Hathi Trust. Created in 2008, it is a digital preservation repository and highly functional access platform. It provides long-term preservation and access service for public domain and in copyright content from a variety of sources, including Google, Internet Archive, Microsoft and in-house partner institution initiative (click here to see the list). Currently (June 2012) it harvests over 10 million digitized volumes in various languages.
Internet Archive. It is a non-profit U.S. organization that aims to build a digital library of internet sites and other cultural artifacts in digital form. It provides free access to researchers, historians, scholars and the general public. Founded in 1996 in San Francisco it includes texts, audio, moving images, and software as well as archived web pages. On the texts section are collected more than 3,4 millions downloadable items (June 2012) from U.S. (for example Library of Congress, full list here) and Canadian libraries (full list here), from Gutenberg, Million Books Project (a project in which contribute various Chinese and Indian libraries, e.g: Peking University Library, Zhejiang University Library, Indian Institute of Information Technology Allahabad), and from other collections ( for example 4,000 texts come from the Japanese digital library, Aozora Bunko). The purpose of Open Library (project of IA) is to display a webpage for every book ever published in the world. Currently (June 2012) it harvests more than 23 millions works (over 1 million free e-book titles and over 250,000 modern works available for th U.S. print-disabled community). The bibliographic metadata coming from libraries and publishers have been associated, providing the full text links when available. The user can contribute new information or corrections to the catalog and can also browse by subject, author or lists members have created.
Project Gutenberg. Project Gutenberg is the first and largest single collection of free electronic books, or eBooks. Created by Michael Hart in 1971, it aims to build a library of electronic version of published books, available for free. The first goal is to digitize the main literature or historical works (the project slogan is “break down the bars of ignorance and illiteracy”). Volunteers provide the digitization of texts that for the most part are not protected by copyright. Currently (June2012) PG offers over 39,000 free eBooks, in ePub format, Kindle format, HTML or text format.
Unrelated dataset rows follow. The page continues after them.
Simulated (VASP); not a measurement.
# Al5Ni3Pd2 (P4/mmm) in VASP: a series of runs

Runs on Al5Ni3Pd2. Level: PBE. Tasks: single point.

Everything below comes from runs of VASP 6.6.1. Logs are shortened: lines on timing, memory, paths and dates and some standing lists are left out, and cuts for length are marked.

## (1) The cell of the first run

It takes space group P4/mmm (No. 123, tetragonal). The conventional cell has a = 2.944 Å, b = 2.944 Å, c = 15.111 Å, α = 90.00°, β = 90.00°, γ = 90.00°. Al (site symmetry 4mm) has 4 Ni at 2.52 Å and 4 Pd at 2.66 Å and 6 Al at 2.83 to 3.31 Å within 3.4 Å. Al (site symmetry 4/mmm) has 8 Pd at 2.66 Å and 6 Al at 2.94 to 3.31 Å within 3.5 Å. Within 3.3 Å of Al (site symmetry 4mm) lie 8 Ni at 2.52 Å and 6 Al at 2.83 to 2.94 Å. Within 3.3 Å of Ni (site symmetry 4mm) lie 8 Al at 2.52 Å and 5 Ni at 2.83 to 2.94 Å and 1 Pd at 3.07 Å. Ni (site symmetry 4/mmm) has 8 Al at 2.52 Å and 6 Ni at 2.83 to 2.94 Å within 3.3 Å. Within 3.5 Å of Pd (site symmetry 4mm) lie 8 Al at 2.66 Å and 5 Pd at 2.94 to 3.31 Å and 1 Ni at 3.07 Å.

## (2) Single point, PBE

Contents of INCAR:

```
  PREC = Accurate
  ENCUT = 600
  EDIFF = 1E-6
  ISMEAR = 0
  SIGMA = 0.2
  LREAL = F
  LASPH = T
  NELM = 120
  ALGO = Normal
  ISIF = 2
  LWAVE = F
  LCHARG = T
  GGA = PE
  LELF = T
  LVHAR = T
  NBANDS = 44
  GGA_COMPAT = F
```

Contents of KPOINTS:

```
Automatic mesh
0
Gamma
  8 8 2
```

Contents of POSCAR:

Wikisource. It is an online library of free content (it stores texts that are not protected by copyright) publications, collected and maintained by Wikimedia foundation. The texts archived are concerned with different period, subjects and typologies (novels, essays, letters, historical documents, laws, etc.). Currently (June 2012) it stores 782,608 texts.
World Digital Library. It is a multilingual digital library promoted by UNESCO and developed by the Library of Congress. It aims to promote international and intercultural understandings, expand the volume and variety of cultural content on the Internet, provide resources for educators, scholars, and general audiences and build capacity in partner institutions to narrow the digital divide within and between countries. Over 100 institutions from different countries (see the full list here) are involved in the project. The site harvests a large collection of manuscripts, rare books, images, video and recordings that testify world’s different cultures. Currently (June 2012) the WDL collects 5990 items that the user can browse by different criteria: place, nation, time, topic, type of item and contributing institution. Navigation tools and content descriptions are provided in 7 languages: English, Chinese, Arabic, French, Russian, Spanish and Portuguese (many more languages are represented in the actual texts, which are provided in their original languages).